Lite Sentences

By Jim Hagarty


I love great names for businesses, especially ones that incorporate a bit of humour in them. I saw a landscaping truck go by today carrying lots of soil and peat moss, etc. The name of the company emblazoned on the doors of the truck was Dirt Cheap.


Personalized licence plate seen the other day: HERISSEXY.


I don’t know what to make of this personalized licence plate I saw this week on a truck ahead of me. The plate read, “NEWD”.


An Internet comment this week following a story: I am not black and never will be but sometimes I wish I wasn’t white.

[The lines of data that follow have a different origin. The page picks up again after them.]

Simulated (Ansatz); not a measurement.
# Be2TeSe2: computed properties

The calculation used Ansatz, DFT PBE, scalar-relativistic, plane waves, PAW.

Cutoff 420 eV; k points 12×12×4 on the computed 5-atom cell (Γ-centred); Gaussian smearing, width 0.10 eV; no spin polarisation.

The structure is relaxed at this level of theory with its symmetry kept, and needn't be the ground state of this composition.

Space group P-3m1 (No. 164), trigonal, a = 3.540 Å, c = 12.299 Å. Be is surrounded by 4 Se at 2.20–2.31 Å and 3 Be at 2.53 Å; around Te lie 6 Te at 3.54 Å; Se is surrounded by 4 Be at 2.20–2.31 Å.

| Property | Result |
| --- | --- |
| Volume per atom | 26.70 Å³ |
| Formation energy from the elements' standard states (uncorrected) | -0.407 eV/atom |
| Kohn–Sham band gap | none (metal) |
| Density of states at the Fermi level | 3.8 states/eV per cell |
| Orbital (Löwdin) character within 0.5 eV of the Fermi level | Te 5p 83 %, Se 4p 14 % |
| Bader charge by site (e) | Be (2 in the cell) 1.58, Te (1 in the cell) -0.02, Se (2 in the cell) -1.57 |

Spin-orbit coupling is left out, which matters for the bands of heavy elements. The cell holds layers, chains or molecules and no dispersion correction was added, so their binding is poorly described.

You bought yourself a nice, black SUV and you want to use your prize to make a statement to the world, to declare your core values for all to see. A window sticker would be nice. Do you choose, “Give Peace a Chance,” “We Shall Overcome” or “God is Love”? No you don’t. This is your declaration. “Whoever comes at me and doesn’t kill me, better start running.” Got it, Hoss.


Emblazoned across the front of a peaked cap: My cow died so I don’t need your bull any more.


The time to look for a job is when you have a job. It is much easier to find one when you already have one. You have more confidence, because you are already working, and because you already have employment, you are not desperate. Everyone respects someone who is trying to better himself but don’t criticize your current employer in an interview even if the interviewer goads you to do so. A person out of work for a while has a harder time. He is apt to be down on himself and he will fish for reasons, when asked, why he has been unemployed.


Here is an explanation for why a dog barks at strangers at the door. When he barks at the postal carrier, the postal carrier always goes away. So, he figures all his barking has paid off. He expects it will do the same with other intruders and is often disappointed when they stay instead of leaving right away like the well-trained postal carrier does.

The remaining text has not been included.